Yesterday, the ProtectSeals team attempted to observe the seal hunt from our rigid, inflatable boat. Sadly, after hours of battling high winds and waves, we had to make the decision to turn back. We were devastated—to know this slaughter would go on without witnesses was too much to bear.
But then we received news. Our helicopter, equipped with a high-powered camera, had managed to make it through the winds to the sealing area. As we were slowly making our way back to port, our helicopter hovered in the sky above the sealing boats, filming everything. And as usual, multiple violations of the law were caught on tape. Yet again, sealers failed to check to ensure the seals were unconscious before hooking, dragging and cutting them open.
One seal was shot in the chest. As blood poured out from under him, he slowly raised his head and tried to crawl. It took an eternity for sealers to arrive and club him. Another seal—still alive—was thrown onto a pile of bloody dead seals in a sealing boat. Realizing the seal was still moving, a sealer smashed his club down onto her skull, in the midst of the dead pile.
These baby seals are subjected to unimaginable suffering every day that this slaughter goes on. They are dying in the most horrible ways, at the hands of this awful industry.
We come out here to expose that suffering to the world. The sealing industry would like the brutality of this slaughter to remain a secret, for the killing to happen out of public view. But we can’t let that happen, and your support ensures it won’t. Because of you, the tragic deaths of these defenseless animals will ultimately bring down the sealing industry. As the images of this cruelty are broadcast around the world, global markets for seal products are closing, and consumers are taking action to stop the slaughter.
Because of the images we gather of this horrible hunt, those who would defend this atrocity simply have no defense.

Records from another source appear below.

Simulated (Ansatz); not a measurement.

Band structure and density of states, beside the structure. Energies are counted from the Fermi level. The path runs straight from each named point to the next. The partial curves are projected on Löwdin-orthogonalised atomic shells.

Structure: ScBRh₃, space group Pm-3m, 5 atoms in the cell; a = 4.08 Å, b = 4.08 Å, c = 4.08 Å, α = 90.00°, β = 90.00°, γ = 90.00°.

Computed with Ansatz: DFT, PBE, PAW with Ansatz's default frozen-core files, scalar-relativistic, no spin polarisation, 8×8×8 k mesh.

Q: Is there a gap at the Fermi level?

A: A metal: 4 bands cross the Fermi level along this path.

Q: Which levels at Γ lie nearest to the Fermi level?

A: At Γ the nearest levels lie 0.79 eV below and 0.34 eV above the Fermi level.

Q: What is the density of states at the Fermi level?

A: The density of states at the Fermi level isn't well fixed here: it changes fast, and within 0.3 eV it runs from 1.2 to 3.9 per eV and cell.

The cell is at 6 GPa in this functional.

Please support the end of the seal hunt in Canada: donate to save seals (your gift will be tripled!), or sign the pledge to boycott seafood from Canada»
Rebecca Aldworth is executive director of Humane Society International/Canada. For the past decade, she has been a firsthand observer of Canada's commercial seal hunt, escorting more than 100 scientists, parliamentarians and journalists to the ice floes to witness the slaughter.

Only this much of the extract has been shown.